Discussion of the Prior Art
In many pumping applications, it is desirable to avoid potential seal leakage
by not using
seals in conjunction with rotating parts. Accordingly, it has become more
common in the pump
arts to employ a magnetic drive system to eliminate the need for seals along
rotating surfaces.
While such pumps may still employ static seals, because of their lack of
dynamic or rotational
seals, they have become known as a "sealless" pump. Indeed, magnetic drive
structures have
been used in the design of positive displacement gear pumps as well.

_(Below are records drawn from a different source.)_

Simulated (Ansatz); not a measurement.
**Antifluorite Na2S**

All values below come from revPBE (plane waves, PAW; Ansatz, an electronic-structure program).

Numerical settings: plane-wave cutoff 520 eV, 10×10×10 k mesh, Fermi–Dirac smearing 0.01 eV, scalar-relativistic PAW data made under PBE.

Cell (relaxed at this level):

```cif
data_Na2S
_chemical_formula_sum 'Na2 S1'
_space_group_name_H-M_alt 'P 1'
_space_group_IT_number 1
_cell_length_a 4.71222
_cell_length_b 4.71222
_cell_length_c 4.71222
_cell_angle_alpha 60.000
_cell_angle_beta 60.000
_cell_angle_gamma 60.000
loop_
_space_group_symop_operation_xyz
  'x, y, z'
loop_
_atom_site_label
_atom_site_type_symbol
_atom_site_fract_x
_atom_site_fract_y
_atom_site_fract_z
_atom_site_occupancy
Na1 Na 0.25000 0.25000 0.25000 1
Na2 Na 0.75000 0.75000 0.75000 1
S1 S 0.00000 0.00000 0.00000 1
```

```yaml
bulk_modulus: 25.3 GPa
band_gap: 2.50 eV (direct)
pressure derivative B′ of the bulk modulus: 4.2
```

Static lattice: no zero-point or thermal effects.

In some prior art magnetically driven gear pumps, it is common to have a
driven shaft on
which is mounted at least one of the gears, generally referred to as a rotor.
In turn, to support
such a rotatable shaft, it is common to use an additional pump housing section
or bracket
between the magnetic drive components and the portion of the pump housing that
contains the
gears. Such pumps also tend to have the second or idler gear rotate on a fixed
shaft. The fixed
shaft may be mounted at one end within the head of the pump housing.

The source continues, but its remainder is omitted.